Dicamba drift complaints are spreading across the Mid-South this season, prompting action to potentially ban it. Regulatory officials in the Southeast know this and are closely monitoring for herbicide misuse and drift complaints in the region.
“Fortunately, Georgia hasn't had any reports of dicamba or 2,4D drift from in-crop use. We've had a few of the typical drift cases but nothing significant. Spraying is heavy right now so we'll monitor things closely over the next several weeks,” said Tommy Gray, director of the Georgia Department of Agriculture’s Plant Industry division.
“We've definitely been monitoring drift more closely this year. We've assigned one of our senior inspectors in south-central Georgia to stay in contact with county agents, cotton scouts, and others should things take a turn for the worse so that we can respond immediately to any significant drift complaints. Visits to dealers early in the season were increased as well to make sure they understood Georgia's applicator training requirement. Our in-house inspector training has emphasized auxin herbicides and potential for off-target damage.” Gray said.
Stanley Culpepper said UGA Extension has been asked to look into a few drift complaints this season.
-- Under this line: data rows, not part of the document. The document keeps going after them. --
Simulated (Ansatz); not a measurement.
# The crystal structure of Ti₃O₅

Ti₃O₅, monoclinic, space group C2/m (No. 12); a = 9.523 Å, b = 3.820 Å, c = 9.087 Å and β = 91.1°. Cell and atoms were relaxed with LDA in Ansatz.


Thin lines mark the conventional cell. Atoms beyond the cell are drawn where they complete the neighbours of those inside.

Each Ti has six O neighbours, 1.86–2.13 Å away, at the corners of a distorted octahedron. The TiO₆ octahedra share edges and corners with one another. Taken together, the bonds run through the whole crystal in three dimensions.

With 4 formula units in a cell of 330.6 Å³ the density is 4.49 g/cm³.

“So far so good with a couple of minor issues we helped address, which is always the case for us but nothing unique at this time,” said Culpepper, UGA Extension weed specialist.
Southeast Farm Press asked officials with the North Carolina Department of Agriculture and Consumer Services if the department had received any dicamba-related drift complaints this season. On June 26, the department provided this statement:
“As of right now in 2017, we have not had any investigations involving the new auxin technology in soybeans or cotton. We have however had four homeowner complaints filed involving dicamba. We have one open agriculture case where dicamba was sprayed nearby, but after looking at the damage it is most likely the cause of paraquat drift from an agriculture field burndown.”
In Alabama, dicamba problems so far have been kept to a minimum, too.
"We have received two possible misuse cases, not yet confirmed. We are operating a little later in spraying this year than usual so folks are spraying now," said Tony Cofer, director of the Pesticides, Plant and Professional Services at the Alabama Department of Agriculture.
David Bennett, senior writer with Delta Farm Press, has followed the Mid-South dicamba-drift issue well and closely. This season, complaints and crop damage, mostly to soybean, are being blamed on the misuse or illegal use of dicamba products in season. In his most recent story, Bennett says Extension specialists are surprised at the scale of the grievances, which are now creeping east of the Mississippi River.